Last year, Director Shree Narayan Singh had made the satirical, socially relevant Toilet: Ek Prem Katha, which made everyone sit up and take notice of a new, sensible filmmaker who could probably say something while also entertaining the masses. However, his followup, Batti Gul Meter Chalu, resembles his God-awful debut, Yeh Jo Mohabbat Hai (2012) way more than his sophomore effort, making you wonder if the latter was merely a flash in the pan.

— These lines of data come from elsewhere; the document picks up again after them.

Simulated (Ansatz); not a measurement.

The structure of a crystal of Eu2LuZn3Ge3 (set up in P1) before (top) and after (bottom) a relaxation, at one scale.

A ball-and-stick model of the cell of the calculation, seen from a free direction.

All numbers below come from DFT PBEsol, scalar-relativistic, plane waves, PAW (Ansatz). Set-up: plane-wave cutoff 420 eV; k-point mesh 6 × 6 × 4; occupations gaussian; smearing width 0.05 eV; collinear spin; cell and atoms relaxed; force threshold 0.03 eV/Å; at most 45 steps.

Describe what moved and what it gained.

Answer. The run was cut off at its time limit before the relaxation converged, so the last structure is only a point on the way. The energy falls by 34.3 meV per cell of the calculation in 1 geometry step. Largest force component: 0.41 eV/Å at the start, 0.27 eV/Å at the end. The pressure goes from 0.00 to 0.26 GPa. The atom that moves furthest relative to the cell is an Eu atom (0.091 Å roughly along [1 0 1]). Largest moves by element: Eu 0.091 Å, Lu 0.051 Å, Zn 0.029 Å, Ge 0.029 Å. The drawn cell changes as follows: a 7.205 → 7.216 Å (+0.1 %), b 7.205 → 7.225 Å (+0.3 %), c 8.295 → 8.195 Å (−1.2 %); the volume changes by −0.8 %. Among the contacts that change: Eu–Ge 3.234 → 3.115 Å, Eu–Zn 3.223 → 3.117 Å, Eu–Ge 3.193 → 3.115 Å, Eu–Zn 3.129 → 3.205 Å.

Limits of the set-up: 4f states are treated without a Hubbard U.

The premise pretty much explained itself in the trailer. S.K. (Shahid Kapoor) and Tripathi (Divyendu Sharma) are chaddi-buddies in quaint Himachal town, with the former also serving as a somewhat unscrupulous lawyer who perennially makes a quick buck through out-of-court settlements. Nauti (Shraddha Kapoor), an over-the-top fashion designer with an inflated opinion of her work, is a other close friend of theirs, but it’s also clear from the onset that something more than friendship is simmering between her and S.K. Everything is happy-go-lucky till Tripathi decides to open a printing press, which also works well till the escalating electricity bills begin giving him sleepless nights. When a monthly bill comes knocking with the obscene sum of Rs. 54 lakh, Tripathi sees no way out of the mess, falls into depression, and takes his own life. This acts as a catalyst that finally awakens S.K. to his true worth as a lawyer, and he decides to battle the privatized electricity company in court.
By the time S.K. wakes from his slumber, Narayan Singh puts us into one courtesy his lacadaisical direction. It also doesn’t help that Sidhartha Singh’s script is extremely stretched and excessively dragged out with the same points repeated over and over again. Almost three hours of the same stuff becomes unbearable to sit through after a time. At some places you feel like yelling at the onscreen characters that ‘yes, we get it, bijli ka bill is a huge burden for many in the country and the bureaucrats in charge are taking us for a ride, with those in small towns and rural areas suffering the brunt of it. Now instead of only beating the drum please find a solution to the problem presented on screen. Garima Wahal’s dialogues, too, fall flat most of the time.
Both Shahid and Shraddha render no favors to the film with their one-note performances. To be fair to Shraddha, she again gets a role that offers little scope for her to perform, but Shahid is the focal point of proceedings, yet fails to lift his act beyond the customary accent alteration and a few funny quips. It looks like if Shahid doesn’t get Vishal Bhardwaj to guide him (Haider, Kaminey), he wander like a lost soul through a film. However subpar the direction and script may be, very good actors are known to add something with their own volition. The least they manage is to not be as disappointing as the film they’re in. Alas…Shahid seems content to forgo such aspirations. It’s Divyendu and Yami who actually emerge unscathed on their supporting roles, but their parts are too half-baked for them to really shine.
Speaking of not shining, the technical departments are as underwhelming as the rest of the film, with the cinematography looking photoshopped in places and the editing being the biggest culprit of making the film a bore. The music is decent, though we doing any of the tunes will stick in your head. The other saving grace of the film are a few moments during the courtroom scenes, which offer a modicum of intensity and even some laugh in an otherwise soporific narrative.
Batti Gul Meter Chalu ends up being a confused, bumbling, and ultimately uninspiring take on a pertinent subject, with too few redeeming factors to warrant wading through its daunting runtime.